A Judge’s Neutrality: Recusal in the Supreme Court

Impartiality and equality in the eyes of the law are the cornerstones of the American justice system. In fact, when Cass Gilbert designed the Supreme Court Building in Washington D.C. he etched “Equal Justice Under Law” into the western façade of the building, highlighting the importance of this guiding principle[i]. Ensuring the impartiality of judges is a key aspect of safeguarding this important American ideal.

Recent cases in which Supreme Court justices have refused to recuse themselves when a bias was perceived has led some legal scholars to question the extent to which equality exists in our nation’s highest court[ii]. Under the current judicial disqualification system, when there may be a conflict of interest, it is up to the individual justices to determine their ability to hear a case without prejudice[iii]. By human nature, the justices are likely to give themselves the benefit of the doubt and hear the case. In order to create a more perfect system and move us closer to our guiding principles, Congress must implement a system for judicial disqualification for the Supreme Court that removes the justice in question from the decision making process.

The Supreme Court itself has determined that there is a problem with allowing judges to determine whether or not they should recuse themselves. In Caperton v. A. T. Massey Coal Co. the Court determined that the failure of West Virginia Supreme Court Justice Brent Benjamin to recuse himself constituted an error in due process[iv]. Justice Benjamin had been elected to the West Virginia Supreme Court due to the support of an executive that worked for one of the litigants, A. T. Massey Coal Co[v]. The executive had been thoroughly involved in the campaign and provided a significant amount of the funding[vi]. Despite his obvious and egregious conflict of interest, Justice Benjamin refused to remove himself from the case[vii]. Though the US Supreme Court found Justice Benjamin’s conduct created an error in due process, they could not agree upon a set of objective standards for recusal[viii]. With the diverse legal opinions that exist on the court, it is unlikely five Justices would ever be able to agree on such a standard. Congress is going to have to act if the judicial disqualification process is to be reformed.

Congress has attempted to implement such a reform in the past. They passed 28 U.S.C. 455(a) which states, “Any justice, judge, or magistrate judge of the United States shall disqualify himself in any proceeding in which his impartiality might reasonably be questioned.”[ix] This law set the subjective standard that exists today. Though the ‘objective observer’ standard rests on good principle, it fails to take the determination of impartiality out of the hands of the individual Justices. The weakness of this measure was demonstrated by Supreme Court Justice Antonin Scalia when he denied a recusal request in Cheney v. United States District Court for the District of Columbia. While the case was pending, Scalia went on a hunting trip with Vice President Cheney. Scalia flew down on the Vice President’s jet, ate meals with the Vice President, and was even in the same hunting party[x]. The abundance of opportunities for ex-parte communication led many observers of the court to question Scalia’s ability to hear the case without prejudice[xi]. Scalia denied a motion that would have removed him from the case despite public outrage[xii]. Scalia demonstrated the weakness of 28 U.S.C. 455(a) and the need for a new system to be put into place.

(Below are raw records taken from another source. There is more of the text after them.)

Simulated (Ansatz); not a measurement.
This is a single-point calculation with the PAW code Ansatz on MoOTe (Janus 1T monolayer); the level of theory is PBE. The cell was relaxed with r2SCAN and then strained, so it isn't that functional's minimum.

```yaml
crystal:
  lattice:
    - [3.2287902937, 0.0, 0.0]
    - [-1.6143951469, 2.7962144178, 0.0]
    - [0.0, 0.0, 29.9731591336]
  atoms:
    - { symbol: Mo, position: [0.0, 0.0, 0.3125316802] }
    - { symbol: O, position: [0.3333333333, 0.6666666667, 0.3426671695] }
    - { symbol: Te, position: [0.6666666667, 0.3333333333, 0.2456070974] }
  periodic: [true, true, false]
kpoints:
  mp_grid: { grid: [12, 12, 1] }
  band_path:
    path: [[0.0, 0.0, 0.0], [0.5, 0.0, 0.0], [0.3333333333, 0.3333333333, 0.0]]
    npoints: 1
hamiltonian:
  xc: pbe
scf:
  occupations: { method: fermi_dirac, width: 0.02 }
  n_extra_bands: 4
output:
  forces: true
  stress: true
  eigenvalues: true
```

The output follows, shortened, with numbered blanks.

One way Congress can achieve this goal is to pass Rep. Chris Murphy’s judicial transparency bill. Rep. Murphy developed the bill after learning about secretive special interest conferences that were attended by Supreme Court Justices[xiii]. The bill would require the Supreme Court to develop a system that gives litigants the ability to request a ruling from the entire Court or a panel of the Court on potential conflicts of interest of individual justices[xiv]. The primary benefit of this system is that it removes the Justice from determining their own impartiality but the decision remains in the Supreme Court, ensuring separation of powers and the independence of the Judiciary branch is protected.

Another way opportunity for reformed would be to establish objective standards for Supreme Court recusal. This can be easily accomplished by Congress if they extend the ethics rules that currently apply to US circuit and district Judges to the Supreme Court justices. These rules are codified in the Judicial Conference’s Code of Conduct for United States Judges[xv]. They provide guidance for federal judges on how to conduct themselves in a legal and ethical manner[xvi]. There are even clauses in the code which describe situations in which Judges must recuse themselves[xvii]. Since the laws are clear and specific, the law has already determined the decision of eligibility. Though there is still some room for interpretation, the majority of conflict of interest motions can be decided through a clear reading of the law. If these rules were applied to the Supreme Court, the Justices would not be able to so easily dismiss their conflicts of interest.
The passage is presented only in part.